The Stories Jesus Told: The King and the Stewards, Luke 19:11–27
September 23, 2014
by Peter Amsterdam
The Stories Jesus Told: The King and the Stewards, Luke 19:11–27
Audio length: 19:18
Download Audio (19.8MB)
(You may need to right-click the above links and select "Save Link As" or "Save Target As" to download videos and audios to your computer.)
The Gospels of Matthew and Luke both tell the story of a wealthy man who was preparing for an extended absence, and who gave his servants sums of money to manage on his behalf.1 In Luke’s Gospel, Jesus tells this parable in Jericho, when He is on His way to Jerusalem, shortly before He is to be crucified. He had just dined with a chief tax collector, Zacchaeus. Going to the house of a hated tax collector was offensive to the crowd following Jesus, as such tax collectors were considered to be both sinners and traitors to Israel. During the meal, Zacchaeus announced that he was going to return the money he had wrongfully taken when collecting taxes. Upon hearing this, Jesus said that salvation had come to Zacchaeus’house that day and that the Son of Man came to “seek and to save the lost.”2 It was in this context that Jesus told this parable.
He proceeded to tell a parable, because He was near to Jerusalem, and because they supposed that the kingdom of God was to appear immediately.
Jesus was traveling to Jerusalem for Passover and was only 18 miles away in Jericho. The expectation of the Jewish people was that the Messiah, someone from the lineage of King David who had reigned a thousand years earlier, would be crowned king in Jerusalem. This Messiah would restore the majesty of David’s kingdom, ridding Israel of foreign oppressors. When Jesus arrived in Jerusalem, crowds gathered before and behind Him, shouting, “Hosanna to the Son of David! Blessed is He who comes in the name of the Lord! Hosanna in the highest!”3 They were all expecting that the end of the rule of the hated Romans, the setting up of the kingdom of Israel with the Messiah as king, was just around the corner.
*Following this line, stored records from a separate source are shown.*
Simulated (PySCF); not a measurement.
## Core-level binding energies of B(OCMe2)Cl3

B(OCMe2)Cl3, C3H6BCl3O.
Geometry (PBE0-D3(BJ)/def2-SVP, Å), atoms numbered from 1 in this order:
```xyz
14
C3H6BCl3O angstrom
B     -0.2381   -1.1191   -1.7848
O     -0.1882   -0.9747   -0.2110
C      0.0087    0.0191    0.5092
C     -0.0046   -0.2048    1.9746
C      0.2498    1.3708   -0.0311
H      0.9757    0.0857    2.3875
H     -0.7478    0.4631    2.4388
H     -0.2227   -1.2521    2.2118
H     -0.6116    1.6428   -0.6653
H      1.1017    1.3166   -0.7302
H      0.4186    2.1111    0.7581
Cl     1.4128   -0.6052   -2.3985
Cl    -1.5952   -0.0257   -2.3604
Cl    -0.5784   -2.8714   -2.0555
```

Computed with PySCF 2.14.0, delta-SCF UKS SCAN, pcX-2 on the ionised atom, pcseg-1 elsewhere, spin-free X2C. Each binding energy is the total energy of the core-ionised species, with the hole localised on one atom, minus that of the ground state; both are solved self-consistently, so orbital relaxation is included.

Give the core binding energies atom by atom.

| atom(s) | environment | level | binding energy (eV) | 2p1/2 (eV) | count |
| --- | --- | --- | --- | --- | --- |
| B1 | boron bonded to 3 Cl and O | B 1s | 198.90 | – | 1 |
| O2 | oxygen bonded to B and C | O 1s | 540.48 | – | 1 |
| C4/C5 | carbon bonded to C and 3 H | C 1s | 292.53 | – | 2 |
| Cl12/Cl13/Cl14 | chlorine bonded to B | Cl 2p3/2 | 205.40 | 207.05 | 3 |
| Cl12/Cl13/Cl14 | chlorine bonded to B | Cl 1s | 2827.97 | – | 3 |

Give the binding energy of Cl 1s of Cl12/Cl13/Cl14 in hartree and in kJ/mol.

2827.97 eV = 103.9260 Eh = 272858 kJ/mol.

Though Jesus had told His disciples that He would be killed in Jerusalem, they didn’t understand His meaning, as they had the typical Jewish expectations regarding the Messiah.4 There was excitement among Jesus’followers as they anticipated His entry into Jerusalem and the possible glory that He might receive there. James and John were looking forward to the near future when they asked Jesus to allow them to “sit, one at Your right hand and one at Your left, in Your glory.”5
He said therefore, “A nobleman went into a far country to receive for himself a kingdom and then return. Calling ten of his servants, he gave them ten minas, and said to them, ‘Engage in business until I come.’But his citizens hated him and sent a delegation after him, saying, ‘We do not want this man to reign over us.’”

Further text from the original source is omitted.